By: Matt Chaney//March 29, 2018
For the first time in 28 years, pay for federal jurors has increased, but it still remains below the federal minimum wage.
The change was included in the $1.3 trillion federal spending bill that passed March 23, The Washington Post reports.
The pay increase comes at the urging of South Carolina Republican Trey Gowdy, Congresswoman Eleanor Holmes Norton, D-District of Columbia, and Congressman Jamie Raskin, D-Maryland.
A press release issued by Norton said that the trio called for the federal government to raise the pay for people serving on federal juries from $40 a day to $50.
The trio wrote a letter to the House Appropriations Subcommittee on Financial Services & General Government asking for the increase.
“While juror compensation was never meant to serve as a substitute for a salary and obviously does not, raising the daily rate of juror compensation to $50 per day would provide some small relief for the sacrifices made by jurors,” the letter said.

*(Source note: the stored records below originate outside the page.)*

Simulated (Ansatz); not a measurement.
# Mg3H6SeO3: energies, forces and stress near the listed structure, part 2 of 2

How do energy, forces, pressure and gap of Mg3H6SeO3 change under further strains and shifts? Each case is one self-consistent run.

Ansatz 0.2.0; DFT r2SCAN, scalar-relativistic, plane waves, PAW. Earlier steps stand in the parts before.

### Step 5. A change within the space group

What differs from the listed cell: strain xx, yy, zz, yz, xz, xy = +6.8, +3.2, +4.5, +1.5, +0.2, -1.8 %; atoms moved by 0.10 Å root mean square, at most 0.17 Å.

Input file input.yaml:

In addition to the increase in starting pay, the spending bill also makes it so that jurors who serve extended periods on petit or grand juries are eligible to receive an additional $10 a day. This would increase jurors pay to close to the minimum wage of $58 a day, but only after extended periods of jury duty.
“This is but a small step in providing reasonable compensation to the people serving this indispensable role in our judicial system,” the letter said.
Eleven other members of Congress also signed the letter.